Tag Archives: History

Dear Kitty

I vividly remember reading The Diary of Anne Frank for the first time. I don’t remember exactly how old I was, but I do remember that shortly after finishing I started to keep my own diary. I was a rather uncreative child, and so I called my diary “Kitty” too. While I understood that her situation was bad, and the her story had a sad ending, I was more taken by the idea of the diary itself than anything else.

At the time, I am certain that I had a limited understanding of World War II, and even less of the Nazis and their idea of an ideal race. It wasn’t until the tenth grade, probably five or six years later, that I saw my first film footage of the Auschwiz liberation. The gas chambers, the emaciated survivors, the mass graves. I had to change my understanding of the world that day. I had to include the idea that someone, anyone, could want to exterminate a whole religion. A whole people.

In my early adulthood I went to the (then) brand new Holocaust Museum in Washington DC. I saw the shoes lined up on the floor, heard the voices of survivors telling their stories, and stood in a train car. I was old enough then to imagine letting go of my own child in hopes that her destination might have a less final fate.
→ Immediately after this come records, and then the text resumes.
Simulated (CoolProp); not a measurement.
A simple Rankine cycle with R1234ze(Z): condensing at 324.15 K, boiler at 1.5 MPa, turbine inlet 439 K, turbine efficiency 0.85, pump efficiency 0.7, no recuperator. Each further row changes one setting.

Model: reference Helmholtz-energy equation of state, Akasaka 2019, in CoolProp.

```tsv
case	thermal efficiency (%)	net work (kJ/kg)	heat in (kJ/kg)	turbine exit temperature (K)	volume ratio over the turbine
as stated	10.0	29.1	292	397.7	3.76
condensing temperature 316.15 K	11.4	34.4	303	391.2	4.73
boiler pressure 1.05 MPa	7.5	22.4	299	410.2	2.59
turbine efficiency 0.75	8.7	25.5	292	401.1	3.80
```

This week, I went to the Dutch Resistance Museum, an excellent and powerful tribute to the many people who took small and large, and even enormous risks to fight the war, the Nazis, and the hatred. I learned about the stories, present in almost every European country, of outrage and solidarity in the face of overwhelming power and strength. I had to think hard about how different it is to be an American learning about this war, or living through it, than a Frenchman, a Dutchman, a German. If you live in Europe, how does your personal story ever recover? How does your country?

Also this week, I stood in the room where Anne Frank wrote her diary. I walked through the bookcase that hid the door, climbed up the very steep stairs, and stepped into the secret annex. It was hard to breathe. I cried when I saw her diary pages, her writing, and especially the photograph of her father, Otto, when he returned to the annex after learning that his wife, his children, indeed all of the people he had hidden with in that annex, were dead.

In preparation for this trip I read Anne’s diary again. As a grown up I now realize that part of what makes it so remarkable is how much like a normal girl’s diary it reads in spite of the fact that Anne and her family were hiding from the Nazis.

My older sister is the favorite.
My mother yells at me too much.
I want to be a famous writer some day.
Gosh that boy is cute.

Of course, then there are the passages where she longs to walk outside, to touch the earth, to dance and sing loudly and not care if anyone will hear. Those are the passages that break your heart. And then the ending which isn’t an ending at all, but just silence. Death.

Even today, no one knows who betrayed Anne and her family. The people who helped her were arrested too. So many of the resistance fighters lost their lives. When you are faced with such hatred and power, do you stand up and risk your own life or do you just try to survive? What would I have done, if faced with such horrible choices? What would I do now?

I like to think that I would have been a resistance fighter. That I would have stolen money to help Jews in hiding, or carried messages to Allied forces. But the truth is, I don’t know what I would have done. I can only wonder. And hope.

As I left the Anne Frank Huis Museum, there was a quote on the wall from Otto Frank:

“To build a future, you have to know the past.”

Perhaps that is the best I can do. That, and, in my own small way, speak and act against discrimination, injustice, and hate whenever I have the chance. In honor of Anne.